PCMLP is currently engaged in research examining and analyzing the fragmentation of the internet, a process that gives greater power to states to regulate and monitor it and develop national internets. Our approach is to focus on Africa as a space where competing tendencies are encouraging this fragmentation, including the securitisation of development proomoted by the US and the rising role of China in the media and telecommunications sector.

The first phase of the project started in January 2010, initially with funding from the ESRC.  It has subsequently been supported by the British Academy, the Internet Policy Observatory at Annenberg’s Centre for Global Communication Studies, and most recently, the Leverhulme Trust. The project will continue until January 2018.
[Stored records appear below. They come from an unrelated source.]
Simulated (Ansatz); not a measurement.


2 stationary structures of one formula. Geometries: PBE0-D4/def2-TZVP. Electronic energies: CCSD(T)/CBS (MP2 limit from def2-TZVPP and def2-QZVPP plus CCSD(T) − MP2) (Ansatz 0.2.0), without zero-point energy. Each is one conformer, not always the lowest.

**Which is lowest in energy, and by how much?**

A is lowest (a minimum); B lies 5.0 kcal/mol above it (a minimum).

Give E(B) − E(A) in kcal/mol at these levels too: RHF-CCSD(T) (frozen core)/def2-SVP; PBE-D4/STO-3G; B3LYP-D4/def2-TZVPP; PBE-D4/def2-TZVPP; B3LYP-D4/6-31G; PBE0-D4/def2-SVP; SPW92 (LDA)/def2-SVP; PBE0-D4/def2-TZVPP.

In addition to academic outputs, it also aims to promote public debate on the increasing role China is playing on the media in Africa and globally and to create a terrain where different conceptions of the media can be shared, beyond ideological divides. As part this effort, several international conferences have been organised including on New Trends in African Media: The Growing Role of China which offered an unprecedented opportunity for Chinese, African and Western media actors operating on the continent, such as CCTV, Xinhua, and the BBC, to confront views on the role and functions of the media and of media assistance in Africa.  This followed on the ESRC workshop that brought together academics from China, Africa and Europe to reflect on China’s increasing influence on the media in Africa and on the implications this has for traditional approaches to media assistance and media development on the continent and beyond.  See the Workshop Programme.  The report from the workshop, China in Africa: A New Approach to Media Development, has been published.

This research has received extensive media coverage on popular platforms such as The Huffington Post, CNN, and Al Jazeera English.